[squid-dev] Squid 5.6 leaking memory when peeking for an origin with an invalid certificate

Hamilton Coutinho hamilton.coutinho at gmail.com
Mon Mar 27 19:47:31 UTC 2023


Hello all,

We moved one step closer to the root cause. We bisected the code and found
out that the commit that introduced the leak is:

$ git show --stat  800967afde7921eb22a2711c5a75b5cd9c9d7178
commit 800967afde7921eb22a2711c5a75b5cd9c9d7178 (HEAD)
Author: Christos Tsantilas <christos at chtsanti.net>
Date:   Mon Feb 22 21:15:32 2021 +0000

    Handling missing issuer certificates for TLSv1.3 (#766)

    Prior to TLS v1.3 Squid could detect and fetch missing intermediate
    server certificates by parsing TLS ServerHello. TLS v1.3 encrypts the
    relevant part of the handshake, making such "prefetch" impossible.

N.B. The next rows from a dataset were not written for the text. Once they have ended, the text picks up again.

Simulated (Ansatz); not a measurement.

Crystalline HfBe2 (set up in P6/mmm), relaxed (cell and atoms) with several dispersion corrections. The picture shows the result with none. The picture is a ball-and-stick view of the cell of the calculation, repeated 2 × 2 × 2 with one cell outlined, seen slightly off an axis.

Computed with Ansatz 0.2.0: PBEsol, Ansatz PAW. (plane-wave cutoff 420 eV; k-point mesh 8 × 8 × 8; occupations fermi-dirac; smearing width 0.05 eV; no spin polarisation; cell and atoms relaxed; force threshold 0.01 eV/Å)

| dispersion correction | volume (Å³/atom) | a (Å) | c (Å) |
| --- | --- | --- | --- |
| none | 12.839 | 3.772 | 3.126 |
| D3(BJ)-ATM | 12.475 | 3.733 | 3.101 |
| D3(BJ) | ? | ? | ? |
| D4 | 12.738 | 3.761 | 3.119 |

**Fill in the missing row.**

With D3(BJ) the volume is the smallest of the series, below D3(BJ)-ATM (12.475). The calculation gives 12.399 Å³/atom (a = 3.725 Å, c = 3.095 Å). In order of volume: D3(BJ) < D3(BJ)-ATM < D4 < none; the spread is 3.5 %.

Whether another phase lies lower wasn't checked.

    Instead of looking for certificates in TLS ServerHello, Squid now waits
    for the OpenSSL built-in certificate validation to fail with an
    X509_V_ERR_UNABLE_TO_GET_ISSUER_CERT_LOCALLY error. Squid-supplied
    verify_callback function tells OpenSSL to ignore that error. Squid
    SSL_connect()-calling code detects that the error was ignored and, if
    possible, fetches the missing certificates and orchestrates certificate
    chain validation outside the SSL_connect() sequence. If that validation
    is successful, Squid continues with SSL_connect(). See comments inside
    Security::PeerConnector::negotiate() for low-level details.

    In some cases, OpenSSL is able to complete SSL_connect() with an ignored
    X509_V_ERR_UNABLE_TO_GET_ISSUER_CERT_LOCALLY error. If Squid validation
    fails afterwards, the TLS connection is closed (before any payload is
    exchanged). Ideally, the negotiation with an untrusted server should not
    complete, but complexity BIO changes required to prevent such premature
    completion is probably not worth reaching that ideal, especially since
    all of this is just a workaround.

    The long-term solution is adding SSL_ERROR_WANT_RETRY_VERIFY to OpenSSL,
    giving an application a chance to download the missing certificates
    during SSL_connect() negotiations. We assist OpenSSL team with that
    change, but it will not be available at least until OpenSSL v3.0.

    This description and changes are not specific to SslBump code paths.

    This is a Measurement Factory project.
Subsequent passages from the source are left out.